THERE IS NOTHING IN POLITICS MORE RADICAL THAN MAKING ANY PROGRESS, PASSING IT INTO LAW, IMPLEMENTING IT, MAKING IT REAL.
THERE IS NOTHING MORE RADICAL THAN DOING THINGS IN REALITY INSTEAD OF THEORIZING FANTASY TO MAKE THE LIVES OF PEOPLE, LIVING BEINGS, THE ENTIRE ENVIRONMENT BETTER, SAFER, MORE SUSTAINABLE AND PREPARING TO PASS THAT ON TO THE NEXT GENERATION.
This Biden Administration has the capacity to move things on in those directions, I believe that is what Joe Biden and Kamala Harris want to do, I think that is what those they are appointing want to do.
The corporate media and the Republicans won't give Joe Biden and Kamala Harris any kind of honeymoon period, I think the American left owes them a four year long one and their full support BECAUSE IF THE EXPERIENCE OF THE PAST FIFTY YEARS OF AMERICAN POLITICS SHOWS ONE THING IT IS THAT THE ONLY VEHICLE THAT IS GOING TO DO THAT IS A DEMOCRATIC ADMINISTRATION IN POWER.
I hope and pray that with the Biden presidency his support of the appointment of Jamie Harrison as the head of the Democratic National Committee, the legacy of Bill Clinton and the DLC is at an end. We have to move on from him. Obama got us part way there, I think Joe Biden can do it. With Bernie Sanders at the head of the Senate Budget Committee, I think things might change in the right direction.
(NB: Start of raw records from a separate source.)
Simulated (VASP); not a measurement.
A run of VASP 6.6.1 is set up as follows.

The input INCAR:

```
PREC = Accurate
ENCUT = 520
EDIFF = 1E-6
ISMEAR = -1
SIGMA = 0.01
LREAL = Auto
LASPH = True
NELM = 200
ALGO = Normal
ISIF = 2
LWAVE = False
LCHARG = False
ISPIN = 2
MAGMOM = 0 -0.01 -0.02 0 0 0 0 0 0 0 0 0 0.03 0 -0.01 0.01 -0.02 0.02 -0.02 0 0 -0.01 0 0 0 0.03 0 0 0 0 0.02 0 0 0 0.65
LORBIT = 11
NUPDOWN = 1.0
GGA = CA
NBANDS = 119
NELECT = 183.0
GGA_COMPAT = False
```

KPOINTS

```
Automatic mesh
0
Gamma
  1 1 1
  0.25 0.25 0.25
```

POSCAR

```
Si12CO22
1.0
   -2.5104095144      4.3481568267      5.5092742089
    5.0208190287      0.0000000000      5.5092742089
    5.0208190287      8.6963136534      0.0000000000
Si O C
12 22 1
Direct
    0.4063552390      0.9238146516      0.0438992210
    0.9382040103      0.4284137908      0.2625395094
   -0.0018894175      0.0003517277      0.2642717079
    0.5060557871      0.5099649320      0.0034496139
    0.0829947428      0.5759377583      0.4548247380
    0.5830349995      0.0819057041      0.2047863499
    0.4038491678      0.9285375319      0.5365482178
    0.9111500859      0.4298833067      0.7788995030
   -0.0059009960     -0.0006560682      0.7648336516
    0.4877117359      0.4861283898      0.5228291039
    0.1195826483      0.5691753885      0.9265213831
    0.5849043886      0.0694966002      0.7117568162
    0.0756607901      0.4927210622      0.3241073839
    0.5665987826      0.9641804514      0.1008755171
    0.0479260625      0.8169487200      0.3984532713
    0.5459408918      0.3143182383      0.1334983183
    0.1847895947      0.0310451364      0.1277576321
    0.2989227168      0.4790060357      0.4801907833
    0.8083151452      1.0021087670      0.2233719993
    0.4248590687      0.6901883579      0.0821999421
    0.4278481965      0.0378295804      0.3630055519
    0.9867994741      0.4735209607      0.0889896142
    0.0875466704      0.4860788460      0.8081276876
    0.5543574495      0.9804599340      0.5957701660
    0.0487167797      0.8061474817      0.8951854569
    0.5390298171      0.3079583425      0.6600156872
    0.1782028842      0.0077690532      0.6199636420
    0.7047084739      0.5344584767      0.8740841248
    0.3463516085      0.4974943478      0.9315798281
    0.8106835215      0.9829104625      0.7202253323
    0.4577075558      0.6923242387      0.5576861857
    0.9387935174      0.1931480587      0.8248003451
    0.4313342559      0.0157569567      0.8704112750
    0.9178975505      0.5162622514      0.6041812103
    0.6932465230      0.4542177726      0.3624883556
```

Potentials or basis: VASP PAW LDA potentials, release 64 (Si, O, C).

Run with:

I was an ardent and complete supporter of Elizabeth Warrens Candidacy a year ago, I think she would have been a great president but what would have been is not the same as what can be. One of the biggest lessons for me this past year is that there are other people in the great and diverse Democratic coalition who, while they may love Warren as much as I do, understood that she would not win against Trumpism. I had been all in on supporting Hillary Clinton even as I was afraid that the garbage bags of lies told about her and, frankly, the problem of Bill Clinton might doom her candidacy. Bill Clinton's grotesquely stupid and irresponsible tarmac meeting with the Attorney General is probably the pivot point which lost her the Electoral College even as she won the popular vote. I think she paid a huge price and the country a bigger one. If I bring that up it is because I'll never not be mad about that anymore than I will James Comey and the New York Times sandbagging her to put Trump in office.
I think more than leaving Trump behind is the promise of the last two days, and by saying that I don't mean not prosecuting Trump, his crime family, his criminal gang and the huge cast of goons and creeps who were the persona scumitae of the past five years. I hope any time someone puts it to Joe Biden to interfere with the actions of the Department of Justice or prosecutors in New York, possibly Georgia, possibly other places that he should say he is not going to allow law enforcement under him to be corrupted by political pressure. We've had that for four years and I hope among those considered for prosecution are Barr, Sessions, Rosenstein, Whitaker, and the rest of the gangster lawyer-liars who served the most criminal regime in our history. Particularly Barr, of course, but the others should be disbarred and behind bars. The lawyers who that could be said of is a long, long list. And in saying that the various bar associations that don't throw out criminals like them, the candidates to be Donald Trump's new Roy Cohn should be investigated for being a corrupting force in the administration of law. The contrast between the bravery of those who forthrightly and clearly and honestly exposed criminality and those who cowered short of calling what was right their in front of them what it was often hinged on whether or not they were lawyers or not.
One of the unexpected things that happened yesterday at noontime - I wanted to know the exact second that Donald Trump was no longer president* - was that I felt an irresistible urge to fall asleep. As soon as I knew that gang of criminals were no longer in charge and protected a tension that I'd come accustomed to for the past four years let up. For me the most perfect of moments yesterday was seeing Kamala Harris presiding over the Senate and laughing about the weirdness of reading the description of her resignation from the Senate. Knowing that Mitch McConnell won't be presiding over the Senate, at least for a while, may have been the highest point for me and that is thanks to the great Stacy Abrams, miracle worker and to the People of Georgia who turned out. I hope that high turnout elections become the norm along with such things as virtual - I pray far less corrupt - conventions and inaugurations.